I can only assume that Threadbare author Andrew Seiple either isn’t hearing criticism of his attempts at anti-racist themes or else he just doesn’t care, but Very Special Chapters about racism have destroyed both of his books that I’ve read so far. The second book of the trilogy, Sew You Want To Be A Hero, was overall an improvement on the first, but the flaw that most crippled the first book has, if anything, gotten worse. Sew You Want To Be A Hero tends to focus more on fights with large parties which allows them to bounce back and forth between multiple perspectives based on whoever’s doing something interesting, and thus is far less prone to retreating into detached narration of the fight, which is good, because when Threadbare actually describes its fights, they tend to be really good.

This book is also far less enamored of the big reveal, especially as time goes on. What big reveal moments it does have tend to be resolved within a few pages rather than, as with Anise Layd’i’s identity in Stuff and Nonsense, the entire book, and by the end the book is relying much more on the question what’s going to happen next rather than what’s going on right now. People who’ve been reading these posts as they come out are probably getting sick of hearing that, but I’m gonna drop the one reference in here anyway, because it’s an important note to make for people who’re only reading the summaries.

And on top of that, the book has shaken off the aimlessness that was the original’s second biggest problem. Whereas Stuff and Nonsense was just a string of four-ish random side quests dumped onto an eleven year old girl and her favorite toy, Sew You Want To Be A Hero is about Threadbare finding Celia again (whose name is also Cecelia, now). Threadbare has Compulsive Hero Syndrome and is regularly distracted from his quest by people in need, but when he finishes saving his friend or the townsfolk or whatever he’s gone chasing after this time, he immediately reorients to his main goal of finding Celia, which gives all these episodic side quests a sense of narrative cohesion.

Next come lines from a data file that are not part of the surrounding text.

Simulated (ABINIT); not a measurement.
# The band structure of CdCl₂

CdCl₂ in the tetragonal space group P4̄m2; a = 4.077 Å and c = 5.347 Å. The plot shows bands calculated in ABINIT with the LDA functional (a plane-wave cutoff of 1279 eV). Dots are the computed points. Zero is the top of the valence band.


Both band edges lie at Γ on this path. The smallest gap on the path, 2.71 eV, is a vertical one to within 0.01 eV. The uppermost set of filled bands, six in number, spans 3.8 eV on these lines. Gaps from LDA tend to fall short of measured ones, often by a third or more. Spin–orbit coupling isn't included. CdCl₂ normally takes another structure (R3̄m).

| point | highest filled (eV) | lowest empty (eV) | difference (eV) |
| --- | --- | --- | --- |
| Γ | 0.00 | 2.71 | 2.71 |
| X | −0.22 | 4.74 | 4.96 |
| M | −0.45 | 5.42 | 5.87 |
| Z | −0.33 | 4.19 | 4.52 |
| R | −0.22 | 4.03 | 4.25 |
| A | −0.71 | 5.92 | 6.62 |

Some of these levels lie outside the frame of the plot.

Part of the problem with Sew You Want To Be A Hero is that it’s developed one new flaw: Death has become completely meaningless. This wouldn’t actually be a problem if it’s something they’d figured out before anyone had died, or even if the people who had died in book one were treated evenly. Caradon is completely dead, beyond saving, but Zuula, who died at almost the same time (and didn’t she actually die before Caradon? I forget, but it was a question of minutes either way), is still around and can be preserved from death indefinitely by Threadbare’s necromancer powers. Caradon’s death is a big deal, but it’s the only death in the entire story that’s irreversible and you can feel the hand of the author demanding that Caradon and only Caradon stay dead. Having a “no one really dies unless there’s a TPK” mechanic is perfectly fine for a LitRPG setting, but having the climax of the first book revolve around “holy shit, people are actually dying” only to then pull back and say “ha ha, just kidding, nobody ever dies for real except when the plot demands it” is a pretty big problem.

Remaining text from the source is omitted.